Open MPI logo

Open MPI User's Mailing List Archives

  |   Home   |   Support   |   FAQ   |   all Open MPI User's mailing list

Subject: Re: [OMPI users] MPI_Reduce performance
From: Ashley Pittman (ashley_at_[hidden])
Date: 2010-09-09 17:34:15


On 9 Sep 2010, at 21:40, Richard Treumann wrote:

>
> Ashley
>
> Can you provide an example of a situation in which these semantically redundant barriers help?

I'm not making the case for semantically redundant barriers, I'm making a case for implicit synchronisation in every iteration of a application. Many applications have this already by nature of the data-flow required, anything that calls mpi_allgather or mpi_allreduce are the easiest to verify but there are many other ways of achieving the same thing. My point is about the subset of programs which don't have this attribute and are therefore susceptible to synchronisation problems. It's my experience that for low iteration counts these codes can run fine but once they hit a problem they go over a cliff edge performance wise and there is no way back from there until the end of the job. The email from Gabriele would appear to be a case that demonstrates this problem but I've seen it many times before.

Using your previous email as an example I would describe adding barriers to a problem as a way artificially reducing the "elasticity" of the program to ensure balanced use of resources.

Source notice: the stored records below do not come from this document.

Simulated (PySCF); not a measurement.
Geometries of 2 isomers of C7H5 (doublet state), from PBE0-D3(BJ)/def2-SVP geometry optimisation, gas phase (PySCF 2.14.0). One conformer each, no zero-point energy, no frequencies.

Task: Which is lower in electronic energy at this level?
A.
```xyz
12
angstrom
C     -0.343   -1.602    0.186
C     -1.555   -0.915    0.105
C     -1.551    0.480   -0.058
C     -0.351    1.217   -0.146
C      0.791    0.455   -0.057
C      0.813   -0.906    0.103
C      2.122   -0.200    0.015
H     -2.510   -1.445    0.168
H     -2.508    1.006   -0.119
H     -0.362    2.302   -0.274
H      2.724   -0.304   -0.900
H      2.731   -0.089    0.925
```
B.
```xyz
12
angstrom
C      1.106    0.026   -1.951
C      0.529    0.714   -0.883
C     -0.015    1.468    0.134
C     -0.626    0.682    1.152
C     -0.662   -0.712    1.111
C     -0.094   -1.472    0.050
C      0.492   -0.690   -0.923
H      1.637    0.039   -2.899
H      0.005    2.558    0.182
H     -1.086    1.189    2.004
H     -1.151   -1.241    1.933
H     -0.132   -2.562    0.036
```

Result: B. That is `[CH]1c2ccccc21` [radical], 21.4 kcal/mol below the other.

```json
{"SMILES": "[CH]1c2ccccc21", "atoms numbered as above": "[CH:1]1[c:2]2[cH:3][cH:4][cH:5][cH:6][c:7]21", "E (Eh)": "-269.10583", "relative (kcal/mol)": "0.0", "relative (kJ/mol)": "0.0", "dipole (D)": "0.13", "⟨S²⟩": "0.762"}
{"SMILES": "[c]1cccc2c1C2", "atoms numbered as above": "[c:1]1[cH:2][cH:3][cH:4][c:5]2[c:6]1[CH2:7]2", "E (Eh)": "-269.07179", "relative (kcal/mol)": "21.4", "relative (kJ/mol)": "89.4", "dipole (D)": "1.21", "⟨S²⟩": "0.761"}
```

> I may be missing something but my statement for the text book would be
>
> "If adding a barrier to your MPI program makes it run faster, there is almost certainly a flaw in it that is better solved another way."
>
> The only exception I can think of is some sort of one direction data dependancy with messages small enough to go eagerly. A program that calls MPI_Reduce with a small message and the same root every iteration and calls no other collective would be an example.
>
> In that case, fast tasks at leaf positions would run free and a slow task near the root could pile up early arrivals and end up with some additional slowing. Unless it was driven into paging I cannot imagine the slowdown would be significant though.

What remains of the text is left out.